The week after Pentecost is called the Afterfeast of Pentecost. It’s a continuation of the feast itself, not a return to ordinary time.
Think of it like Bright Week after Pascha. We don’t celebrate Easter Sunday and then immediately move on. We keep celebrating for eight days. Pentecost works the same way. The feast is too big to contain in one day, so we stretch it out across the week that follows.
Monday: The Day of the Holy Spirit
The day immediately after Pentecost has its own name. We call it the Synaxis of the Holy Spirit. A synaxis is a gathering or assembly, and on this day we gather specifically to honor the Third Person of the Trinity. We sing many of the same hymns we sang on Pentecost Sunday. The liturgy feels almost identical.
If you come to church that Monday expecting everything to shift back to normal, you’ll be surprised. We’re still very much in Pentecost mode. The red vestments stay out. The festal tone continues.
A Fast-Free Week
Here’s something practical: you don’t fast during this week. Even though Wednesday and Friday fall in it, we suspend the usual fasting rules. The whole week is treated as a feast, which means we eat normally throughout.

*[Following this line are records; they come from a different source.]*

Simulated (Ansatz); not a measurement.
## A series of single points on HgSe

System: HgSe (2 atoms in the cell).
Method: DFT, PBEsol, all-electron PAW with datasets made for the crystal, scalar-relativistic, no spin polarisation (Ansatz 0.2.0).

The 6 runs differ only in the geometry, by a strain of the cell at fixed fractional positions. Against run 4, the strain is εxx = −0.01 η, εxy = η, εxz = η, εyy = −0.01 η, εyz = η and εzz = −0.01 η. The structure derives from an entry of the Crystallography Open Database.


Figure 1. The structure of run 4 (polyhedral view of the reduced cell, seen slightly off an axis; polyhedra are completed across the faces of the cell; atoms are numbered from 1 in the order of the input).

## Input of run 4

For those of you coming from Baptist or non-denominational backgrounds, this might seem like a strange detail to mention. But in Orthodox life, fasting is the norm. We fast most Wednesdays and Fridays all year long, plus four major fasting seasons. So when we say a week is fast-free, that’s significant. It marks the time as special.
If you work rotating shifts at one of the refineries around Beaumont and you’re trying to figure out when you can and can’t eat what, this week is simple. Eat whatever you want. It’s a feast.
How Long Does It Last?
The Afterfeast of Pentecost runs until the Saturday after Pentecost. That Saturday is called the Leave-taking, or Apodosis in Greek. It’s the formal conclusion of the feast. We sing the Pentecost hymns one last time, and then we move forward.
The Sunday after Pentecost is All Saints Sunday. This isn’t random scheduling. There’s a theological connection. The Holy Spirit descends at Pentecost, and the first fruit of the Spirit’s work in the Church is the saints. All of them, from the apostles to the martyrs to St. Seraphim of Sarov to your grandmother if she died in the faith. We celebrate them all together on that first Sunday after the Spirit comes.
After that, we start counting. Second Sunday after Pentecost. Third Sunday after Pentecost. We’ll keep counting all the way until next Lent begins. The whole rest of the year is measured from Pentecost.
Why This Matters
If you’re used to thinking of church feasts as single days, this takes some getting used to. Christmas, Pentecost, Pascha, these aren’t 24-hour events in Orthodoxy. They’re extended celebrations that shape entire weeks.
This isn’t just liturgical fussiness. It’s about letting the reality of what we’re celebrating actually sink in. The Holy Spirit descended on the Church. That’s not a historical fact we acknowledge and move past. It’s the ongoing reality we live in. The Spirit is still here, still active, still making the Church what it is.
So we take a whole week to let that settle into our bones. We pray the same prayers multiple times. We hear the same Gospel readings. We sing the same hymns until they’re not just words anymore but something we’ve internalized.
And we don’t fast, because you don’t fast at a wedding feast. The Bridegroom is with us. The Spirit has come. There’s nothing to do but celebrate.
If you’ve never experienced this week, come to services during it. Monday especially. You’ll see what it means for a feast to have an afterfeast, and you’ll understand a little better how Orthodox time works. We don’t rush. We let things unfold at the pace they need to unfold at. Even if that means singing the same kontakion for eight days straight.